At first blush, in hijacking the U.S.-flagged container ship Maersk Alabama and taking its American captain hostage (leading, of course, to a dramatic Navy SEAL rescue staged from an American destroyer), Somali pirates seemed finally to have overreached. Over the past couple of years, the sneering audacity of Somali pirates has become a constant in international affairs. More than 150 ships were attacked off the coast of Somalia and in the Gulf of Aden in 2008. But have Somali pirates spelled their doom by finally awakening a sleeping, or at least distracted, giant in the United States? Perhaps not. Even with this new level of outlaw insolence, it isn't clear that greater attention and more resources from the U.S. Navy--by far the world's most powerful--and its estimable maritime partners will stop the Somali pirates.
Like anti-drug forces in Latin America, anti-piracy patrols in the Indian Ocean confront the so-called balloon effect, which refers to how when you squeeze a balloon in one place, you'll merely send the air to another. When security forces eradicate coca crops or crack down on cocaine processing in one area, drug cartels simply relocate operations.

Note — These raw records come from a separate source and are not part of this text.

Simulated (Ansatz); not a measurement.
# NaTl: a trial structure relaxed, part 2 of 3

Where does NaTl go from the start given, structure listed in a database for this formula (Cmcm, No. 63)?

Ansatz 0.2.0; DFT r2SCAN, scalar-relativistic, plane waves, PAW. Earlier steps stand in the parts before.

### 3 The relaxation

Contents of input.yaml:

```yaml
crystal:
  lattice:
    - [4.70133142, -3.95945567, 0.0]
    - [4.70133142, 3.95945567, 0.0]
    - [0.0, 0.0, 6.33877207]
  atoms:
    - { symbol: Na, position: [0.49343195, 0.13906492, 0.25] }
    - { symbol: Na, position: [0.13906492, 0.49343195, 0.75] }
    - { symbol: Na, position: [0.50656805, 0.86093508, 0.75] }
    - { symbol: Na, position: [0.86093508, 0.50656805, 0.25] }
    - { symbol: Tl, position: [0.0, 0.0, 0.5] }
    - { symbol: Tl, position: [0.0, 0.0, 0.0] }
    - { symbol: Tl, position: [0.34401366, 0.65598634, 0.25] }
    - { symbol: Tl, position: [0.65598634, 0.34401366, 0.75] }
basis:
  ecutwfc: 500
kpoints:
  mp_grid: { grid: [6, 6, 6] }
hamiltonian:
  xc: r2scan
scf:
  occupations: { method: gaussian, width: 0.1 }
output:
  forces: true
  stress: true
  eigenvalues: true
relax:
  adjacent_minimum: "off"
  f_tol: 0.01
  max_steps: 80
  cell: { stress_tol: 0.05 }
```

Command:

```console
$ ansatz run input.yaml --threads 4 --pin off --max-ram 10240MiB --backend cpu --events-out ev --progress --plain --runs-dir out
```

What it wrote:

Similarly, while navies have deployed more ships to the Somalis' area of operation in the past several months, the pirates have still been successful in evading them. Even with European, Iranian, Russian, Indian, Chinese, and Japanese forces--East African nations have no appreciable blue-water maritime capability--engaged, the anti-piracy coalition has the unenviable task of patrolling a million square miles of water in the Indian Ocean. Quite understandably, the U.S. Navy and its partners concentrated their assets on the Gulf of Aden, which provides the strategically and commercially vital link to the Arabian Peninsula. But the pirates were still able to target the Maersk Alabama when it was 300 nautical miles away from the nearest anti-piracy ship.